The tribal economy here was lifeless as stone in the early 1980's, when Edwards fled this backwoods pocket of Wisconsin, certain that survival would mean existing on crumbs from the Government.
He joined the Marines for a stint, then settled near Milwaukee, where as a construction worker he earned enough to buy a small house and become familiar with the trappings of middle-class life. But he never quite felt comfortable in the mall-and-traffic rhythms of suburbia.
So the growth of tribal gambling in recent years, which created 120,000 jobs on reservations and an additional 160,000 spin-off jobs, breathing a whisper of prosperity in the nations of Indian country, meant homecomings for people like Edwards.
"I never thought it would be possible to come home," said Edwards, who works at the Lake of the Torches casino here, and just last November finished building a knotty-pine house. "There was nothing here when I left, and there was no reason to think there was ever going to be anything here. So you left."
After more than a century of American Indians leaving reservations for cities and towns, many tribes have started to experience a reversal in the trend, said Tim Giago, a Lakota writer and former publisher of Indian Country Today, the nation's largest American Indian newspaper, with main offices in Rapid City, S.D.
"This is really the biggest story in Indian country," Giago said, "people actually starting to come home for jobs."
Numbers on such homecomings are hard to come by, partly because the trend is so new. Even with gambling, many tribes still struggle mightily with poverty in conditions that are often much worse than those found in the poorest of urban neighborhoods, but there is plenty of reason for rejoicing over the turn of events in Indian country.
Edwards, 34, who earned about $50,000 a year as a construction worker, and is regarded here with awe for his service as a marine in Beirut, also rejoices over his return. "Look at the stars and the moon - it's like daylight," he said, awestruck. His view of the heavens had been obscured for years by the neon and sulphur glow of city lights.

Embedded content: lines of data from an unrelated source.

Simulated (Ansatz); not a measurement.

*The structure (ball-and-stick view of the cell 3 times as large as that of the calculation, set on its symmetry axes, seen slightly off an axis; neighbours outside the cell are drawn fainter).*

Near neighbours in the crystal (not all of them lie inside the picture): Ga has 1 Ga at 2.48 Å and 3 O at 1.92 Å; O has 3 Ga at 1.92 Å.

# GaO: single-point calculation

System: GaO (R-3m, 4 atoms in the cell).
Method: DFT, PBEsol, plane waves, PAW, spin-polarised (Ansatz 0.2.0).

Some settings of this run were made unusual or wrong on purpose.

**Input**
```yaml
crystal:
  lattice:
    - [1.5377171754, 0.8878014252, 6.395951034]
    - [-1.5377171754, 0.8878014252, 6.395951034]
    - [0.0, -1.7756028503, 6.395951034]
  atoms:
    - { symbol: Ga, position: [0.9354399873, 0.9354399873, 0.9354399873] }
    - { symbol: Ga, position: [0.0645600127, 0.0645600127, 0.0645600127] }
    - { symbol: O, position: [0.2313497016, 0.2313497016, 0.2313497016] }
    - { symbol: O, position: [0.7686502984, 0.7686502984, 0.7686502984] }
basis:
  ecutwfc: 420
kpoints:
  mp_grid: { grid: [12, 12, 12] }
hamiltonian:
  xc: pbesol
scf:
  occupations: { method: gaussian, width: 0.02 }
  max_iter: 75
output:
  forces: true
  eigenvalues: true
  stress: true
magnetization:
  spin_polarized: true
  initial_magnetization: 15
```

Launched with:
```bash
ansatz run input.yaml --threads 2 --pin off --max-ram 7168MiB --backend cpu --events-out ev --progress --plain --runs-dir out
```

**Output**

In his new job, which does not pay as much as his old trade, Edwards trains workers at the casino for jobs ranging from card dealer to dishwasher. Some of the workers have reached their late 30's without ever having earned a paycheck.
"I grew up on that hill across the road," Edwards tells the recruits. "I know what life on the reservation can mean."
Growing up on the Lac du Flambeau reservation, Edwards learned to harvest wild rice in the late summer and to dance at the powwow, where his godfather, David Careful, gave him the name Little Fawn. Living just 100 steps from Lake Pokegama, he learned to fish in the darkness with flashlights and nets, to clean walleye, to shoot, gut and dress a deer, and to sprinkle tobacco in thanks.
He also knew the feeling of going to bed hungry. His mother was so sickened with alcoholism that she could not care for a baby. He became a ward of the state and was placed as a foster child in his Aunt Flora's two-bedroom house, a ramshackle place on the hill that was already crowded with eight other people.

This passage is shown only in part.